How to calculate Scope 3.11 emissions

Scope 3 emissions include indirect emissions across the value chain that are not directly controlled by a company — for example, upstream supplier processes or the downstream use of sold products. For manufacturing companies, Scope 3 emissions are especially relevant as they often make up the majority of a company’s CO₂ footprint and encompass emissions across the entire value chain. This also includes so-called downstream activities, which refer to emissions that occur after the product is sold — such as those generated during product use by customers. Emissions from category 3.11 fall under this group.
What are Scope 3.11 emissions?
Scope 3.11 refers to emissions generated throughout a product’s lifetime during its use phase — for example, from the energy consumed while operating a machine or vehicle.
These use-phase emissions are broken down into a. direct use-phase emissions and b. indirect use-phase emissions:
- Direct use-phase emissions: Emissions from direct energy consumption such as fuel or electricity, as well as from products that emit or contain gases during their use.
- Indirect use-phase emissions: Emissions associated with indirect energy or electricity consumption required to use the product.
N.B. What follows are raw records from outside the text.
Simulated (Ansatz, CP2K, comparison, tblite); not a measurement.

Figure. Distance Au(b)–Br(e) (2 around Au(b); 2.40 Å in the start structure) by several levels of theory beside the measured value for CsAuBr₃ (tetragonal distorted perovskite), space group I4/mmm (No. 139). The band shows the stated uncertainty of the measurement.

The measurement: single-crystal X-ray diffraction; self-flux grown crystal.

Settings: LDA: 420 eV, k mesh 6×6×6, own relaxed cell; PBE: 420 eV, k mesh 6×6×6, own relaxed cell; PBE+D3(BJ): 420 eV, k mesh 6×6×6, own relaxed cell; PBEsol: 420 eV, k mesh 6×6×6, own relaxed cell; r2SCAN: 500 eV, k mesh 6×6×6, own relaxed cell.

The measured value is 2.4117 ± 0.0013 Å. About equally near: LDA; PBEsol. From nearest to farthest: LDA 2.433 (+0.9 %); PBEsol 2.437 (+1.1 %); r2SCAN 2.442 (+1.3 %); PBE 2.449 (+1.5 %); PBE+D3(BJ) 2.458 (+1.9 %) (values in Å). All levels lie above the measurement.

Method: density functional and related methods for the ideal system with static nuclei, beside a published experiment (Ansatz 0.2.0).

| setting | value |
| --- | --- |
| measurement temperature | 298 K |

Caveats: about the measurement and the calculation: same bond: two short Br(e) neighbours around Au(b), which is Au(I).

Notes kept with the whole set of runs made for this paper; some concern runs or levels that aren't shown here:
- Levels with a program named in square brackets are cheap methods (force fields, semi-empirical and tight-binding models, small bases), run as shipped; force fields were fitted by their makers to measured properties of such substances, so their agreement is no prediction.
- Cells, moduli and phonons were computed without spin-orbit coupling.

Different calculation methods apply depending on whether the emissions are direct or indirect.
How to calculate emissions for different product types
1. Products with direct energy consumption
This includes products that consume energy (fuel or electricity) directly during use. To calculate Scope 3.11 emissions, companies multiply the number of product uses over its lifetime by the quantity sold and the emissions factor per use.